With the introduction of the standard 2 bytes opcode in Python 3.6, the following set of macros are used to handle code access.

INSTR_OFFSET(): This macro provides the byte offset of the current instruction into the array of instructions. This expands to (2*(int)(next_instr - first_instr)).
NEXTOPARG(): This updates the opcode and oparg variable to the value of the opcode and argument of the next bytecode instruction to be executed. This macro expands to the following snippet.

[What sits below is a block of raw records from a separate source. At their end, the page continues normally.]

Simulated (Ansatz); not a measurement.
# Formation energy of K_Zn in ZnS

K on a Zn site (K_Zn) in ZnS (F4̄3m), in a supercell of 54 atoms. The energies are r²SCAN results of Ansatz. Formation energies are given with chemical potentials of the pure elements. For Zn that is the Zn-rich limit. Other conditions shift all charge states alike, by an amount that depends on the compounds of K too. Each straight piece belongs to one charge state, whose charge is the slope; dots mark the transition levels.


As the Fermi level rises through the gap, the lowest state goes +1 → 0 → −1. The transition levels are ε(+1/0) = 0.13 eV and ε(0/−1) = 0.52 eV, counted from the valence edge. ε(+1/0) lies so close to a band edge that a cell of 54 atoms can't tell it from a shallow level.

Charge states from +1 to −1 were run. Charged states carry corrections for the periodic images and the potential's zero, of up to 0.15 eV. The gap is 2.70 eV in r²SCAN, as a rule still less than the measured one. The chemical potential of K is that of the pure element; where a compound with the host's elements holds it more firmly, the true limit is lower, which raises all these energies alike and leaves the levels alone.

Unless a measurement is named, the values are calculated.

Listing 9.3: Expansion of the NEXTOPARG macro

        do { \
            unsigned short word = *next_instr; \
            opcode = OPCODE(word); \
            oparg = OPARG(word); \
            next_instr++; \
        } while (0)

The OPCODE and OPARG macros handle the bit manipulation for extracting opcode and arguments. Figure 9.0 shows the structure of a bytecode instruction with the argument to the opcode taking lower eight bits and the opcode itself taking the upper eight bits hence OPCODE expands to ((word) & 255) thus extracting the most significant byte from the bytecode instruction while OPARG which expands to ((word) >> 8) extracts the least significant byte.

JUMPTO(x): This macro expands to (next_instr = first_instr + (x)/2) and performs an absolute jump to a particular offset in the bytecode stream.
JUMPBY(x): This macro expands to (next_instr += (x)/2) and performs a relative jump from the current instruction offset to another point in the bytecode instruction stream.

PREDICT(op): This opcode together with the PREDICTED(op) opcode implement the Python evaluation loop opcode prediction. This opcode expands to the following snippet.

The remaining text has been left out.